While I regarded Gen. Wesley Clark as a terrible candidate, I had respect for his experience in uniform and his outlook on foreign-policy issues. However, in his essay in The New Republic, Clark endorses a series of proposals more rooted in fantasy than reality and demonstrates his unsuitability for involvement in the war on Islamofascist terror — in which he would surely play a significant role during a Kerry administration.
Clark argues for a course correction in Iraq without clearly explaining why the current course is a failure, except by pointing at polls that says people think it’s failing:
But today, 14 months later, the mission is in shambles, scarred by rising Iraqi popular discontent, continued attacks against U.S. forces, infiltration of foreign fighters, mounting civil strife, and no credible sense of direction.
Despite President George W. Bush’s calls for staying the course, American public opinion has clearly turned against the mission. Some have already pronounced it a failure.
This is nonsense. We’re dealing with two minor conflicts in Najaf and Kufa that have mostly burned themselves out, and a lousy deal in Fallujah that we should have thought through better. Other than that, the news has been mostly unremarkable for its success, as the soldiers and Marines on the ground have been saying in their letters and blogs. Power has been mostly restored, human-rights groups are flourishing, and the Iraqis can look forward to self-government for the first time ever. Clark hits the panic button far too early. No one said it would be smooth, but we remain in control and the insurgents become more desperate every week. Saying that we’re losing Iraq is akin to claiming that California was about to collapse entirely into chaos during the Rodney King riots.
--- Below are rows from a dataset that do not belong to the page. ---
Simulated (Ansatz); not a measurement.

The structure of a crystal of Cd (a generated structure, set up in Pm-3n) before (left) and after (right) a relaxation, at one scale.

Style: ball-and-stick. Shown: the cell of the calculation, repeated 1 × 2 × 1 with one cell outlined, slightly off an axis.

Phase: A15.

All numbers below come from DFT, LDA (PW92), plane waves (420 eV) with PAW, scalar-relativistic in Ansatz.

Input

Who knew an American general could get that hysterical?
While our troops should help secure the borders and handle internal threats that are too large for the still-nascent Iraqi forces, they should, as soon as possible, stop policing the country for one simple reason: They’re not very good at it. Instead, we need to involve Middle Eastern countries and the larger international community in building a unified Iraq with a representative government that doesn’t threaten its neighbors or serve as a magnet for Al Qaeda recruiting and that exerts enough control to ensure domestic stability and promote economic development. …
n essence, the Bush administration has scared Iran and Syria into believing that, if the United States is successful in its occupation of Iraq, they will be the next targets. To the Iranians and Syrians, the implication is that their survival depends on dragging the U.S. mission in Iraq into failure. Furthermore, America’s perceived pro-Israel bias, and its failure to engage seriously in resolving the Israeli-Palestinian conflict, has fed the poisonous atmosphere fueling Arab anger toward the United States and its efforts in Iraq.
Clark blames the US for the Palestinian’s refusal to stop bombing Israeli pizza parlors, a stance that should draw hysterical laughter from everyone except Yasser Arafat. The US has hosted at least two drawn-out conferences between the Irsaelis and the Palestinians, which produced plenty of serious plans and absolutely no desire on the part of the Palestinians to do anything about them. During the Clinton administration, Ehud Barak handed them a state on a silver platter, and they launched the intifada in response.
Memo to Clark: the Israeli-Palestinian conflict will only reach resolution when the Palestinians decide to accept the existence of Israel. No amount of American pressure not already applied will make them understand this. The nations of the Middle East do not help this problem, they exacerbate it. Iraq clearly was among the leaders, paying $25,000 to the families of suicide bombers as payment for murder in its multi-threaded support for terrorism. Iran and Syria openly support terrorist groups such as Hamas, Islamic Jihad, and Hezb’ Allah, which aim for the annihilation of Israel. Does Clark seriously believe that they’re going to convince the Palestinians to lay down arms, or to turn up the heat?
Similarly, Clark’s notion that we should invite the neighboring kleptocracies, thugocracies, and mullahcracies into Iraq and expect the end result to be a representative government is so incredibly naive as to challenge all credulity. In reading this, I had to ask myself if Clark really believes this, or is just flacking for the Democrats. Clark keeps straining the imagination by claiming that we should use our experience in the Balkans to accomplish this, when we have spent most of a decade in the Balkans working with neighboring governments, all of them Western democracies, and still haven’t established representative government where it didn’t exist before. In Kosovo, we haven’t even established whether a separate representative government to be our goal, despite the several years the West has spent there as “peacekeepers”.
Whether or not we’re failing in Iraq, an assessment that in either case would be premature at this point, Clark’s essay clearly shows that Clark is not the man to lead this nation or its foreign policy. Casting blame on the US for the obstinacy of Palestinian anti-Semitism while believing the Iranians and Syrians to be partners in democracy shows a disconnect from reality so severe that I wouldn’t have believed it unless I read it for myself.